"If $R$ is a UFD, then the factorization of any element as a finite product of irreducible factors is unique up to within order and unit factors."
One could argue that this means that if for instance $ab$ and $cd$ are factorizations of a number into irreducible element, then there is a unit $u$ such that $au = c$ and $b$ = $d$. This seems fishy too me.
I think it means that if for instance $ab$ and $cd$ are factorizations of a number into irreducible elements, then there are units $u$ and $v$, with $uv = 1$ such that $au = c$ and $bv = d$. The reason beeing that given a factorization one could multiply by $1 = uv$ and then multiply $u$ with one irreducible element and $v$ with another, thus maybe changing the factors.

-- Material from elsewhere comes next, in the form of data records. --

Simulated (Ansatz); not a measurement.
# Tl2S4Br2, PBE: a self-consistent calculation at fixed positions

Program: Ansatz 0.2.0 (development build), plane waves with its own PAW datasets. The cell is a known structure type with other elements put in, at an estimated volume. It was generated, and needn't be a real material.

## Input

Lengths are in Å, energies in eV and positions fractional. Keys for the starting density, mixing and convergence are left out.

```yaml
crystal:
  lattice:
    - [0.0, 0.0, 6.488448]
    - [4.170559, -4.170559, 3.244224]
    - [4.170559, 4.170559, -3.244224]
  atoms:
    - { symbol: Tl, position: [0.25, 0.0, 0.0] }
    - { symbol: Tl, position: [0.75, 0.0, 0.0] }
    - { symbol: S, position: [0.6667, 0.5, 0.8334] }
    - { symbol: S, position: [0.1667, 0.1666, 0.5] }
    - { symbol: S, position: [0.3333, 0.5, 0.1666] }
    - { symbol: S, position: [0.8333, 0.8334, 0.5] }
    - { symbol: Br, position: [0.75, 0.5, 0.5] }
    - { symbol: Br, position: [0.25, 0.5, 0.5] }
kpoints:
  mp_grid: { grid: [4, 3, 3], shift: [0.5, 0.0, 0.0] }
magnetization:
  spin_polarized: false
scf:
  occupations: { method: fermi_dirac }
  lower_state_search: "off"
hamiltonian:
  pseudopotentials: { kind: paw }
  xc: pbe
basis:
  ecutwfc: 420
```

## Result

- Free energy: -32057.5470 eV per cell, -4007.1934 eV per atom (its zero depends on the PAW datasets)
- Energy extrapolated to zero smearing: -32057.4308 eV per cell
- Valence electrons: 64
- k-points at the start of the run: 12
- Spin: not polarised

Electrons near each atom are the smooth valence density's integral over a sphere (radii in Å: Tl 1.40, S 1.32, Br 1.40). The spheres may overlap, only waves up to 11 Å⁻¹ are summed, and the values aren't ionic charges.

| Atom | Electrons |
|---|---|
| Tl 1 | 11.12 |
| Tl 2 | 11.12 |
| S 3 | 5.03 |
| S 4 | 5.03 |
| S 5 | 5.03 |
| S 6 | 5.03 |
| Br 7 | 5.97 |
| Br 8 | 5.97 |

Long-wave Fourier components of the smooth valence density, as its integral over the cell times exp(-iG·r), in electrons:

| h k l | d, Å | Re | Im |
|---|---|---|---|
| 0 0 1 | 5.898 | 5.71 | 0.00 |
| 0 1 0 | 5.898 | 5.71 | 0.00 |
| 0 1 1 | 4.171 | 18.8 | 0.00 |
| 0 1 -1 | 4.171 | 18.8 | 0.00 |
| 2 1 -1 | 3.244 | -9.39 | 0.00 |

What is the correct way to interpret the statement?
Edit: Changed the title
You're exactly right. Let $R$ be a UFD, then you could state the unique factorization condition as follows:
For any $a\in R$, let $[a]$ denote the set $\{au : u\in R^\times\}$.
Then if $a_1a_2\cdots a_n = b_1b_2\cdots b_m$ with $a_i,b_i$ irreducible, then $n = m$, and there is some permutation $\sigma\in S_n$ such that $[a_i] = [b_{\sigma(i)}]$ for every $i$.